“Steamboat Willie” (see above) was a landmark event in the history of film animation. It was the first time Mickey Mouse (or any other cartoon) had synchronized sound and image. Silent animation’s time was up. Disney studios became an empire. Its production of Snow White and the Seven Dwarfs (1937) brought in over $400 million (worldwide). Other successes would follow.
Animated cartoons continued production. And in 2001, Academy Awards were given, for the first time, to the Best Animated Feature Film of the year. Since then, the Disney Animation Studios have won Oscars in that category 3 times. Their winners were: Frozen, Big Hero 6, and Zootopia. Five other studios have also won the award. One of my favorite animated films (Wallace and Gromit: The Curse of the Were-Rabbit) was produced by Aardman Animations (in England). Even Tim Burton gone a couple nominations for Best Animated Feature for his work. One was for another favorite of mine: Frankenweenie. (see below) (Yes, it was about a dog. No surprise there.)
But the big winner in this category has been Pixar. In the 16 years that Academy Awards have been given to the year’s best Animated Feature film, Pixar has been in the spotlight more often than anyone. They have received 11 nominations for Best Feature and have won an Oscar 9 times! These achievements have far surpassed any other film studio. Their 9 winning films were: Finding Nemo, The Incredibles, Ratatouille, WALL-E, Up (my favorite), Toy Story 3, Brave, Inside Out, Coco (see below).
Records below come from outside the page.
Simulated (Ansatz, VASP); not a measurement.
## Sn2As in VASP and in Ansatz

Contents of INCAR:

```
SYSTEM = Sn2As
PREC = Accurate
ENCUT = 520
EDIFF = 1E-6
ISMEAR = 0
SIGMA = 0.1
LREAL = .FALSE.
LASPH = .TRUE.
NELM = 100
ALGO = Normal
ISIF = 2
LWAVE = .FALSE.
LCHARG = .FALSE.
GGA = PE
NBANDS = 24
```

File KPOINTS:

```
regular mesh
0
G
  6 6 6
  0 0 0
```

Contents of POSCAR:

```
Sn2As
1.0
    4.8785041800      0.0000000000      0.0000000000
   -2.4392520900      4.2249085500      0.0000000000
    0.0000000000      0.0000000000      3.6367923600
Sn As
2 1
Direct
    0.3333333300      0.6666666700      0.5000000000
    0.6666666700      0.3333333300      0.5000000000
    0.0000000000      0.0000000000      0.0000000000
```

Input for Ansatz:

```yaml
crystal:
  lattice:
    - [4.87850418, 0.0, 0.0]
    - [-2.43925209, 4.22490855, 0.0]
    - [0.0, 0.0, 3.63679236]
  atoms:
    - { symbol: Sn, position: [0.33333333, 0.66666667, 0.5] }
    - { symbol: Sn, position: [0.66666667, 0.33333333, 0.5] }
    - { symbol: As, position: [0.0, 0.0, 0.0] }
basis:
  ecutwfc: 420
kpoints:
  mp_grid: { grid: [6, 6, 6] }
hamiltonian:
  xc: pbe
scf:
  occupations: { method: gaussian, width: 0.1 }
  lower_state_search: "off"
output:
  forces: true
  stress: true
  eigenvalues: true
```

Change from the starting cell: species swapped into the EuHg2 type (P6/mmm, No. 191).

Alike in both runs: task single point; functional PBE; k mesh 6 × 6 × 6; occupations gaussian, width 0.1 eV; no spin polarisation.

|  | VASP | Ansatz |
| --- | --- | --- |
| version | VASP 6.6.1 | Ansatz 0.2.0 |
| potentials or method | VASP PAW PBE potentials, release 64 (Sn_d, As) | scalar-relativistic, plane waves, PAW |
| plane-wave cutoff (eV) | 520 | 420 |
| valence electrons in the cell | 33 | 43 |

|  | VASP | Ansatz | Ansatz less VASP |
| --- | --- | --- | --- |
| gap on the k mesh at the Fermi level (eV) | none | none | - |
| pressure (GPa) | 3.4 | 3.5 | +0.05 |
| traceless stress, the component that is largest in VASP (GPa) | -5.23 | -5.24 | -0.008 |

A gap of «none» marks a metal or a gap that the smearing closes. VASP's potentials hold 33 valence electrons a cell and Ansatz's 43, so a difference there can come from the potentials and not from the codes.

Up (see below) featured my favorite animated character (Dug, the dog, who could talk –thanks to a special collar he wore). He and everyone else who has helped produce Pixar’s 20 animated films have brought in (for the company) a total of $ 13,149,500,000!!
It looks like –when it comes to producing Academy Award winning Animated Feature Films—the new dynasty, surpassing Disney and everyone else, is: Pixar! Surprise!
PS = What has been YOUR favorite Pixar film?